The Wild Vine
THE WILD VINE: OR, AN EXPOSITION ON ISAIAH'S PARABOLICALL Song of the Beloved: Isa. 5.1, 2, 3, &c. By NEHEMIAH ROGERS, Pastor of Messing in Essex. Yet I had planted thee a noble vine, wholly a right seed: How then art thou turned into the degenerate plant of a strange vine unto me? Jer. 2.21.

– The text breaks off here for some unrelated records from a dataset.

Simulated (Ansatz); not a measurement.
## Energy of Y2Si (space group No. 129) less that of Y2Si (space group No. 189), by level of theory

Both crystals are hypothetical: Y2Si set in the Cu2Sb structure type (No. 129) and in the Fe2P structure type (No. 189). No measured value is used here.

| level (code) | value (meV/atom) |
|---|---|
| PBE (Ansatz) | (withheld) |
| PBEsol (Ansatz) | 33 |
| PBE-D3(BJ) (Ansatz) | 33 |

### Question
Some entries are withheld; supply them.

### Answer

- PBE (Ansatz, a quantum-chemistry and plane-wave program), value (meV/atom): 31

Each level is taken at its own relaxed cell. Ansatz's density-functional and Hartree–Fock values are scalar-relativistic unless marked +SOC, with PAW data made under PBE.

PUBLISHED FOR Edward Brewster
1632
1. 3. Ingrossers;
whose practise is to compasse sea and land to get a commoditie into their hands; which having once obtained, they set a price upon it as large as their owne consciences: Or else hoard it up only to make a dearth without a scarcitie. I deny not but it is lawfull to buy the overplus of any commoditie, and when mens turnes are served in times of plentie, to take the residue (as Joseph did) that in time of dearth he may have to helpe the Common-wealth, with some good and moderate gaine to himselfe also: But these in stead of laying up to prevent a dearth, doe hoard up to procure one; which time is the Ingrossers day, wherein he doth enrich himselfe with the spoile of the poore. Against these very persons Amos thus prophesieth;Amos 8.4, 5, 6. Heare this oh you that swallow up the poore, that you may make the needie of the land to faile; saying, when will the new moone be gone that we may sell corne? and the Sabbath, that we may set forth wheat, and make the Epha small, and the shekell great, and falsifie the waights by deceit? and buy the poore for silver, and the needie for shooes; yea and sell the refuse of the wheat? They had long (as it may seeme) kept up the corne for this purpose, that it might grow deare; and now they had a time to serve their turne in, and they must set it to sale in all haste, so that they thought the new moone and the Sabbath daies appointed for Gods owne service, too long untill they were a selling: And now they intend to prey upon the poore, for they will sell little for much; lessening the measure, and enhancing the price. The poore shall buy the refuse deare, which is little worth, and sell themselves cheape, even in a manner for old shooes to pay for it. Here God sent corne, and the devill sent garners: Nay, in some sort they were worse than the very [Page 312] Devill himselfe: for he seemed to have some charitie in him, when he would have had Christ,Matth 4. to turne stones into bread, and so make a plentie in time of scarcitie: but these endevoured, what in them lay, to make a scarcitie in the midst of plentie, turning bread into stones, a tricke beyond the Devill. Are not these Oppressors?